Caroline Willard speaking at Southwest Lending Conference

At Wednesday's Southwest Lending Conference in Austin, Cornerstone Credit Union League President/CEO Caroline Willard welcomed attendees with a few thoughts about the Movement and some takeaways from her recent visits with credit unions around the region.

Willard said she wants to make sure credit unions are geared up to serve their members better than banks can serve customers. She feels strongly about the sustainability of the Credit Union Movement and says credit unions can do a lot in addition to what they might already be doing. She touched on three things the League does to help, which is communicate, advocate, and educate.

Having started out as a marketer, Willard believes strongly in great communication. She urged credit union leaders in the audience: "Don't be the best-kept secret."

Some of her concerns surround the things the public doesn't realize credit unions do. She cited a number of myths and misconceptions, as revealed by the CUNA Awareness Initiative and related quantitative research. One myth is the claim of social responsibility.

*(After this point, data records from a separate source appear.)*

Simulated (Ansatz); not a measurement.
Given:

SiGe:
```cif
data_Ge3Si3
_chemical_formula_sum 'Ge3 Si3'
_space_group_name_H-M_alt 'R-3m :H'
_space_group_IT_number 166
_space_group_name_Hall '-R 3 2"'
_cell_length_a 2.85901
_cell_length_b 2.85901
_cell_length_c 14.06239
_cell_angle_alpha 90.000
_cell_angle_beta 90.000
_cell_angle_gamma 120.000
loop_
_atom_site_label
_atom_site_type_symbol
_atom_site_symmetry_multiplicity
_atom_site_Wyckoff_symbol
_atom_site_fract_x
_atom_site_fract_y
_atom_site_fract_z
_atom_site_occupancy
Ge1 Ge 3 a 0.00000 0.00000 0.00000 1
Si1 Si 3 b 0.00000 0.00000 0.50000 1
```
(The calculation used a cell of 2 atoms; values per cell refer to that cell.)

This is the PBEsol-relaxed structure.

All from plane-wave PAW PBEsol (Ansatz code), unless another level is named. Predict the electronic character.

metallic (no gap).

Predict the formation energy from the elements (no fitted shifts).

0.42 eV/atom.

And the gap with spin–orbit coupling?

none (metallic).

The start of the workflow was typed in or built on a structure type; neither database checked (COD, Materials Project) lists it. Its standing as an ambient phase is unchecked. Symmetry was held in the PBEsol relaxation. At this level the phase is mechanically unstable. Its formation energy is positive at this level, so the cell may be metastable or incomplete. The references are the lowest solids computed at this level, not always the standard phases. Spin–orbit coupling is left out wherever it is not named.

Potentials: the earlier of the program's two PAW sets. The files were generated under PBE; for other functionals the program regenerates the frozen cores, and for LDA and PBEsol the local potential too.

"Every brand is claiming social responsibility, so it's not wholly ownable anymore," Willard said, pointing out that even McDonald's boasts about their social responsibility efforts. Credit unions have to look for other differentiators as well.

Another concern is the language credit unions use. For instance, banks "stole" the verb banking and bank, she said. We don't say, "We credit-union at XX Credit Union" or that the transactions there are considered credit-unioning. But what's the alternative? There's not an easily identifiable term for credit unions other than the common term of banking.

CUNA's research also found there's not an easy way to define a credit union in sound bites. Our own definitions are much longer than banks' that almost need no added definition. The research also found that when credit unions try to distinguish themselves from banks, bashing banks doesn't work.

Here are some other myths about credit unions:

  • People don't know they can join.
  • People question the need to "join" a financial institution.
  • People think credit unions are only for people in need.
  • Credit unions are too small, which may equate to not as sound.
  • Credit unions aren't as savvy or technologically advanced, or data may be less secure.
  • Credit unions aren't scalable and can't grow like banks.

Some backlash concepts include:

  • Compared to "status" cards, described as "platinum" "gold," etc., people thought credit union cards lacked status.
  • Surprising even researchers, there was backlash on the use of the word "member." Consumers didn't get it.
  • Also negative, "cooperative" failed miserably with consumers.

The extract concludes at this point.